Traffic judge Vernon D. Hitchings Jr. dismissed a contempt citation against a 58-year-old Norfolk woman yesterday a few hours before she was to explain to him why she had described his court as "a three-ring circus" in a newspaper letter.
The 59-year-old judge refused to tell reporters why his charge against retired bookkeeper Frances Savage was being dropped. But he was quoted in a Norfolk newspaper today as saying that he is still convinced that Savage is guilty of contempt of court for criticizing him in a newspaper.
"Judges, while they are subject to freedom of speech, criticism and expression of opinion, do not have to endure misrepresentations of fact or character misrepresentations," the judge was quoted as saying. The jurist defended his contempt action saying that, under Virginia law, the critical letter amounted to "a clear and present danger to the judicial efficiency of the court and the judge."

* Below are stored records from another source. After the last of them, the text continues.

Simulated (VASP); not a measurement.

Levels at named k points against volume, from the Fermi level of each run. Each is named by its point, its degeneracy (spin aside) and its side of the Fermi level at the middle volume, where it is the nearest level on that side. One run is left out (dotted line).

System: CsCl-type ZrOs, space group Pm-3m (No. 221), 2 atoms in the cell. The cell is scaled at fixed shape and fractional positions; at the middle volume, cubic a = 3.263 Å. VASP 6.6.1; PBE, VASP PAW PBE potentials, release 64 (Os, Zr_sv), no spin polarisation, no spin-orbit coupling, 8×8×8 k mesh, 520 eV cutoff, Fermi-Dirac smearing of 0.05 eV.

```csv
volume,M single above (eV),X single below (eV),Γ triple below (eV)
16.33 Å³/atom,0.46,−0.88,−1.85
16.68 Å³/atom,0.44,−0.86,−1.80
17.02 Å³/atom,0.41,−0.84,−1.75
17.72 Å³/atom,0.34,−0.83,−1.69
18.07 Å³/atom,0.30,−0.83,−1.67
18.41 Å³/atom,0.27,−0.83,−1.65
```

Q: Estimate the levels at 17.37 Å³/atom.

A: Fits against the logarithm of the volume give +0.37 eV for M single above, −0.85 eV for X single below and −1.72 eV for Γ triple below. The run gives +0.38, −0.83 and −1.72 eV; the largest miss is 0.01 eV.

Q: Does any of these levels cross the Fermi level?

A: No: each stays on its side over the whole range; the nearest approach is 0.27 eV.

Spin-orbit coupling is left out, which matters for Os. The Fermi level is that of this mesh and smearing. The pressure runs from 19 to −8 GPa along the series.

The judge's surprise action in dropping the charge left Savage at once frustated and triumphant. The gray-haired mother of two and grandmother of three had promised to take her First Amendment fight "all the way to the Supreme Court, if necessary." Yesterday she told reporters at her Norfolk home that she would ask the American Bar Association to begin investigating "procedures" in Hitchins's court.
"I want justice," Savage said. "My case is not over. I feel that I now have a responsibility to the people of this community to see that the practices in our local courts be examined."
Savage was infurated that Hitchings had dismissed charges in a minor traffic case against her husband, Nathan Savage, and another driver without listening to her husband's defense or hearing his witnesses.
Frances Savage had written a paper letter saying: "After a morning in traffic court, I have come to the conclusion that if crime is running rampant in Norfolk, it is because the innocent have no voice or chance to state their views." The day after her letter appeared, she was handed a contempt summons issued by Hitchings which carried a potential sentence of a $50 fine or up to 10 days in jail, or both.
Press law specialists and legal scholars had called the summons "without precedent" and "blatantly unconstitutional." Hitchings' action also stirred many people in Norfolk as well.
"Ninety-nine percent of the people in this town think she had every right to say what she wanted to say," said Marilyn Doheny, a part-time bank employe, indignantly yesterday. "If I hadn't had to go to work today, I would have gone to court to support her," she added.
Within hours of issuing his summons, the gruff-voiced judge, who is chief judge of Norfolk's General District Court, found much of this seaport city arrayed against him.
On Sunday, The Virginian-Pilot and Ledger Star ran an editorial entitled "Leave Her Alone" in which the newspaper said that while Hitchings "may well have a reasonalbe explanation" for his action, "what matters is the right of Mrs. Savage to express views free from the . . . threat of a summons to spend time in jail."
The newspaper followed up its editorial yesterday by spreading over two pages 15 letters to the editors concerning the Savage case, only one of which supported Hitchings.
In the five days since she received the summons, Savage said she had been "besieged" with phone calls and letters from people who had experienced frustrations similar to hers in Norfolk traffic court. Others from out of state who had seen television network stories also called to voice their support she said.
Savage, who is Jewish, said one rabbi had called with an offer to celebrate Rosh Hashannah - the Jewish New Year - with her if it passed while she was in jail.
Another woman offered an unlimited supply of chicken soup, Savage said.
Meanwhile, Hitching's traffic court, whose procedures have disturbed some bar association officials, opened as usual yesterday with Hitchings, apparently untroubled by the ruckus he created.
Hitchings' methods have drawn criticism because of the speed with which he wades through his typical weekday docket of 200 to 300 cases. Hitchings was quoted today as priding himself that he had run his traffic court "like a railroad" for almost 25 years.
Yesterday morning, for example, his first case took three minutes. The judge cut short the attorney's cross-examination of the investigating police officer and meted out a suspended $40 fine and court costs for running a stop sign. The second case took about 90 seconds to decide - Hitchings dismissed the charge. His third case only took about two minutes for the judge to find the party guilty and impose a fine for driving while drunk.